Winter Football DOES Matter and Kerry are off the pace
Sport

Winter Football DOES Matter and Kerry are off the pace

IT’S AMAZING sometimes the simple facts we ignore in a bid to rationalise what we’re watching. I’ve heard and read a wide variety of wise old football people saying that we shouldn’t read anything into Dublin’s routine demolition of a ‘shadow Kerry side’ in Killarney on Sunday.

Any attempt to analyse a game at this time of the year will be met with a sad shake of the head and perhaps a sigh, if you are even deemed worthy of it, from such people. We are each entitled to our opinion – and it is indeed debatable how much Sunday’s game in Fitzgerald Stadium “matters” – but it’s frustrating when statistics that are so simple to check are ignored.

Look, it’s not rocket science. You go on the web and look up the Dublin team that played Mayo last Autumn. Ditto for the Kerry team that played Donegal. You compare them with this week’s teams and, hey presto, the guff is exposed. Seven Kerry players started both games. Seven Dublin players started both games. Include the subs, and there were 10 Kerrymen who played in both of games to eight Dubs.

Enough of showboating our internet skills. Does the game matter? Well, that depends on how much you want to learn from it. As far as the old school are concerned, any reversal in the championship of any result from this time of the year is incontrovertible proof that spring football is somewhere south of irrelevant.

These people would not get very far into a science degree. Well, of course team’s fortunes in a one-off knock-out game seven months from now might be different. No one took Chelsea’s Champions League victory last season as evidence that we should ‘read nothing into that Premier League shite’.

Yet if Kerry beat Dublin by a point this September many will be the howls of derision that we dared criticise the Kingdom for scoring four points in 105 minutes of football in February.

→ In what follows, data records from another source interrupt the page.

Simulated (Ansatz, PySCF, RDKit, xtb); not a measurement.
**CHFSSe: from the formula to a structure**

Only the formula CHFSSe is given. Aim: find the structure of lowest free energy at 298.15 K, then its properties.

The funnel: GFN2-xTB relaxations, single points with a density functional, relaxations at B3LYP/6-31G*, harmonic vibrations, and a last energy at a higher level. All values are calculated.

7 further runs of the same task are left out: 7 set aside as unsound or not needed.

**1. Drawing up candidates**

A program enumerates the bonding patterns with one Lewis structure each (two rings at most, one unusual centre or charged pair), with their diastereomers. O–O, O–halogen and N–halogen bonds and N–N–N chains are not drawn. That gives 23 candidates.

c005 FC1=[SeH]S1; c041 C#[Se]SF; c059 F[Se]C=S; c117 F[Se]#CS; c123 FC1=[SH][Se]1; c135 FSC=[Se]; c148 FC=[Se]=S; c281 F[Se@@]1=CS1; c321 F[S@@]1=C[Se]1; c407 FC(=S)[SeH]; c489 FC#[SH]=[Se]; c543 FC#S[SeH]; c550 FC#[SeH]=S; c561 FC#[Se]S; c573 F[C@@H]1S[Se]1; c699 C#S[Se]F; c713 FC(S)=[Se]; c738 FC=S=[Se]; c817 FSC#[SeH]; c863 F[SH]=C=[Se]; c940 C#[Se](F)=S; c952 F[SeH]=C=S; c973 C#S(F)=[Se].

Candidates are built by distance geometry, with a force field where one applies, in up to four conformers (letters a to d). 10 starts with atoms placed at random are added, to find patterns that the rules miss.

Spurs beat Man United 3-2 at Old Trafford last autumn and now sit 17 points behind them in the Premier League table. Yet people who analysed performances in that game are not now held up to ridicule for failing to take into account rumours that United had a heavy physical session the day before that game and, furthermore, had very little ball work done.

So there’s the counter-guff; on to the game. The real worry to come out of it for Kerry is not that Dublin might destroy them in similar fashion in the championship this year: it is what might be happening in the championship five years from now.

Both counties mixed the experienced with the experimental and the contrast in how each side’s young guns fared could not have been more marked. One passage of play in the 19th minute summed up the difference.

Wing-forward Mike O’Donoghue picked up possession in his own half, and for perhaps the first time in the game, he had some time to decide what to do with it. ‘Stam’ is not a bad player – he scored two goals in the final in Kerry’s 2008 All-Ireland U21 victory – but in this game he already had a couple of mistakes under his belt. Perhaps it affected him, because instead of doing something constructive, he abdicated responsibility by flicking a handpass a few yards sideways to James Walsh.

Walsh, put on the spot, showed even less composure, badly scuffing his kick straight to Cian O’Sullivan. The ball had finally found a man full of confidence, one who would deservedly take the TV man of the match award for his superb use of possession. One beautiful, crisp 40-yard foot pass later, the Kerry full-back line, creaking under the weight of such deliveries already – despite the manful efforts of Aidan O’Mahony – were forced to concede a free. Bernard Brogan obliged to make it 0-6 to 0-0.

In that vignette we see all Kerry’s cause for concern. O’Mahony and Tomas O Se were the ones carrying the fight to Dublin. It is not that the younger players are bad footballers. In a lesser county, flashes such as James O’Donoghue’s fine goal in Castlebar or Patrick Curtin’s battling point to break Kerry’s duck on 22 minutes would be taken as encouragement.

In the Kingdom, the bar is higher. These men are expected, in a few years’ time, to take on the mantle of Colm Cooper and Declan O’Sullivan and Kieran Donaghy. Being a reasonably good footballer can’t compare with being a footballer of the year, and so Kerry fans will look at O’Donoghue’s two bad wides on Sunday, at the couple of times Curtin was dispossessed, and they will feel sobered.

Cooper will be back and Donaghy and the two O’Sullivans featured yesterday. Bryan Sheehan will presumably shift his winter weight and the O Ses and O’Mahony will steel themselves for another summer. And Kerry will be hard to beat – might even, if everything goes right for them, have another All-Ireland in them.

The real worry for Kerry supporters and Eamonn Fitzmaurice is that we won’t be able to say such things in a few years’ time.